The leader and the lock
Frequently, a system requires there to be only one of some thing. For example:
- • Only one node is allowed to be the leader for a database partition, to avoid split brain (see “Handling Node Outages” on page 156).
- • Only one transaction or client is allowed to hold the lock for a particular resource or object, to prevent concurrently writing to it and corrupting it.
• Only one user is allowed to register a particular username, because a username must uniquely identify a user.
Implementing this in a distributed system requires care: even if a node believes that it is “the chosen one” (the leader of the partition, the holder of the lock, the request handler of the user who successfully grabbed the username), that doesn’t necessarily mean a quorum of nodes agrees! A node may have formerly been the leader, but if the other nodes declared it dead in the meantime (e.g., due to a network interruption or GC pause), it may have been demoted and another leader may have already been elected.

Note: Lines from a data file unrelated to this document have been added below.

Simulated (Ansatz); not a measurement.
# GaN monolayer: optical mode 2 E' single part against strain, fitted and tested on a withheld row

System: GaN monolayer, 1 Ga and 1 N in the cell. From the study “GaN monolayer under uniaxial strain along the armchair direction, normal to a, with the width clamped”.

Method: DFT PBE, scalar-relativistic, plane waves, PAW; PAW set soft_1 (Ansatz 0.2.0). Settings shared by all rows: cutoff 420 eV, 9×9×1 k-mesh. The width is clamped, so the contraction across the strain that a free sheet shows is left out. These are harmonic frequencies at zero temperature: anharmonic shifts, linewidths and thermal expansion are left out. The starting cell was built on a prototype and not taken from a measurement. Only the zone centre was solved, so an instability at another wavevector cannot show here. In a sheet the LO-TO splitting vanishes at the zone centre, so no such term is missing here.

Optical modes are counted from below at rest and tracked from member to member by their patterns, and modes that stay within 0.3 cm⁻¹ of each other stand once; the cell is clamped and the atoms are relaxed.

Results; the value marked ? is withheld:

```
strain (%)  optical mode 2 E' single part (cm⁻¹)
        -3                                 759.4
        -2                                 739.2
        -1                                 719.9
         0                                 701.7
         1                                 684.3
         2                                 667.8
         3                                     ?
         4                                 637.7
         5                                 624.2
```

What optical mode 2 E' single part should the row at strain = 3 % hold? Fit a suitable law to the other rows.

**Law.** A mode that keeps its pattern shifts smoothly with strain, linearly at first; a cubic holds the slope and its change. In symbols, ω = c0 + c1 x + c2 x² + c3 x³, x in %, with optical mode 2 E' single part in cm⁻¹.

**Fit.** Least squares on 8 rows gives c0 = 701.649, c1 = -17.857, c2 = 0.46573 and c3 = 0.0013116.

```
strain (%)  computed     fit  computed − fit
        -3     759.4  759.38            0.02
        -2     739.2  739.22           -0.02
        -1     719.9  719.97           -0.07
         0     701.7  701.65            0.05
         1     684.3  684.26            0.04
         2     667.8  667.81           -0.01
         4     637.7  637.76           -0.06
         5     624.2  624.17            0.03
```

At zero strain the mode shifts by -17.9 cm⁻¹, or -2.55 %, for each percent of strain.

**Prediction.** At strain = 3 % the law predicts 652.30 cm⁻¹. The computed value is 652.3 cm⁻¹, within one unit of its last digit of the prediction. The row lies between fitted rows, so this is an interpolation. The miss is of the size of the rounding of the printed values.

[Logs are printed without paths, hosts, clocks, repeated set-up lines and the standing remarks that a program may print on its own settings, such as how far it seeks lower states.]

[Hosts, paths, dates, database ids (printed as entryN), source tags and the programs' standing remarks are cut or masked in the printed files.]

If a node continues acting as the chosen one, even though the majority of nodes have declared it dead, it could cause problems in a system that is not carefully designed. Such a node could send messages to other nodes in its self-appointed capacity, and if other nodes believe it, the system as a whole may do something incorrect.
For example, Figure 8-4 shows a data corruption bug due to an incorrect implementation of locking. (The bug is not theoretical: HBase used to have this problem [74, 75].) Say you want to ensure that a file in a storage service can only be accessed by one client at a time, because if multiple clients tried to write to it, the file would become corrupted. You try to implement this by requiring a client to obtain a lease from a lock service before accessing the file.
Figure 8-4. Incorrect implementation of a distributed lock: client 1 believes that it still has a valid lease, even though it has expired, and thus corrupts a file in storage.
The problem is an example of what we discussed in “Process Pauses” on page 295: if the client holding the lease is paused for too long, its lease expires. Another client can obtain a lease for the same file, and start writing to the file. When the paused client comes back, it believes (incorrectly) that it still has a valid lease and proceeds to also write to the file. As a result, the clients’ writes clash and corrupt the file.